According to a new study authored by Rachel Margolis and Mikko Myrskyla, happiness of new parents decreased drastically after their newborn comes in the world.
The study was conducted on a sample of 2,016 German citizens. At the onset of the study, all participants were childless. The study followed the participants until two years had passed after the birth of the first child in some cases.
Initially, all participants participated in a survey designed to measure their level of happiness. One question directly asked ‘How satisfied are you with your life, all things considered?’. Respondents had to rate their level of satisfaction from 0 to 10, representing completely dissatisfied, respectively completely satisfied.
The researchers noted:
“Although this measure does not capture respondents’ overall experience of having a child, it is preferable to direct questions about childbearing because it is considered taboo for new parents to say negative things about a new child.”
This study explained a longstanding contradiction regarding fertility and birthrate, not only in Germany, but across developed countries. In Germany, couples want to have, on average, two children.
Nonetheless, for the past 40 years, the birth rate remained at the same level – 1.5 children per woman. It seems this low birth rate, despite declarations, may be explained by the decreasing level of satisfaction parents feel after having their first child.

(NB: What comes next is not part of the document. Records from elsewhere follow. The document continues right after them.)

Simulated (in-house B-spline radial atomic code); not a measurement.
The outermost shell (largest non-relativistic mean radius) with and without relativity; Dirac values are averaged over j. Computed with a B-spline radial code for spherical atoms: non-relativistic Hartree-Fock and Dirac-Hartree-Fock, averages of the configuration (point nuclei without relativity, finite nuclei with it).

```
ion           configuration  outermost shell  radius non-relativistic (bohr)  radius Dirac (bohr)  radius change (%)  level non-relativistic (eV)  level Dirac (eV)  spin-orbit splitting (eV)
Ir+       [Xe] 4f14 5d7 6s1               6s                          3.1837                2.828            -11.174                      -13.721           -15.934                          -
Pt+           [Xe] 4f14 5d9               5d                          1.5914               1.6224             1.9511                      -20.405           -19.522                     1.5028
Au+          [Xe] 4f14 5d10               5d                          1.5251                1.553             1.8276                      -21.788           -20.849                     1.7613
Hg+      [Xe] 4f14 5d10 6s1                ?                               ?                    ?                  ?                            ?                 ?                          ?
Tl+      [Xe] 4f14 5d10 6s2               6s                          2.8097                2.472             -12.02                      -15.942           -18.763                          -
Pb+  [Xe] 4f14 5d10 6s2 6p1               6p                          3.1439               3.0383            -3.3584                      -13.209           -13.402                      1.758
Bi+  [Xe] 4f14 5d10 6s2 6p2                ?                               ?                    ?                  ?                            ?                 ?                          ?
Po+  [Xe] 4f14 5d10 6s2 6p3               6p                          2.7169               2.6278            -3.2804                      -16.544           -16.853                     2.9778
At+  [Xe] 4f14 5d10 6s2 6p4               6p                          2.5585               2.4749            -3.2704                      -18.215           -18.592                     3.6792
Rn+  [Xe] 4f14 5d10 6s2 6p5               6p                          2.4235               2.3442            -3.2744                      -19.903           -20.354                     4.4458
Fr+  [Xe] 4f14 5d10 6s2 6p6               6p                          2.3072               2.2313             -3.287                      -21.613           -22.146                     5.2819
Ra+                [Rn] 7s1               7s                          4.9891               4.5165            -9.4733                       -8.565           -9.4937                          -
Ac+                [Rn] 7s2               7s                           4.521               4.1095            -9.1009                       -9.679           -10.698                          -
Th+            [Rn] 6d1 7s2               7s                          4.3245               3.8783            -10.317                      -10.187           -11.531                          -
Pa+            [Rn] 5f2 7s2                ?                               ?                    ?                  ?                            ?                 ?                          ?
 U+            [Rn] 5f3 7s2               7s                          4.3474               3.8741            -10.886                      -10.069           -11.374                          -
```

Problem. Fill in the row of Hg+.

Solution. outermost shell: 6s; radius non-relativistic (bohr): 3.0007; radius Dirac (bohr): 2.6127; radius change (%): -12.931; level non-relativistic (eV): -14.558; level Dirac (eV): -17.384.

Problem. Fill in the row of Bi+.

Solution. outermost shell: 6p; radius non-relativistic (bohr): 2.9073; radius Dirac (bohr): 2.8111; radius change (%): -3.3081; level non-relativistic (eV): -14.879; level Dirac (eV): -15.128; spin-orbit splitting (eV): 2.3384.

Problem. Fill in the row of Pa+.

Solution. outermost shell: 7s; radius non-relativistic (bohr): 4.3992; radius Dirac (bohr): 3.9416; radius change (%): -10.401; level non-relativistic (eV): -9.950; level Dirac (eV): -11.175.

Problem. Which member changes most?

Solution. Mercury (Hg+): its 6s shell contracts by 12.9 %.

The study conducted by Rachel Margolis of the University of Western Ontario and Mikko Myrskyla, the director of the Max Planck Institute for Demographic Research, indicated that prior to the birth of the first child, most couples report a higher level of happiness than before, explained partly by the anticipation of their newborn and the pregnancy.
Once the child is born, only 30 percent of the participants declared that they maintained their level of satisfaction and happiness. In some cases, it even increased.
But another 37 percent of the new parents reported a unit drop following the birth of their first child. 19 percent reported a two-unit drop, while another 17 percent reported a three-unit decrease.
On average, the happiness of new parents dropped by 1.4 units. Previous studies showed that once people get a divorce, their happiness drops by 0.6 units. Unemployment is equated with a one-unit drop, while the death of a partner is also equated with a one-unit drop. In perspective, a 1.4 unit drop in happiness after the first child is born is a severe social occurrence.
The findings of this study pinpoint the need for more support towards new parents, if national birth rates are to grow.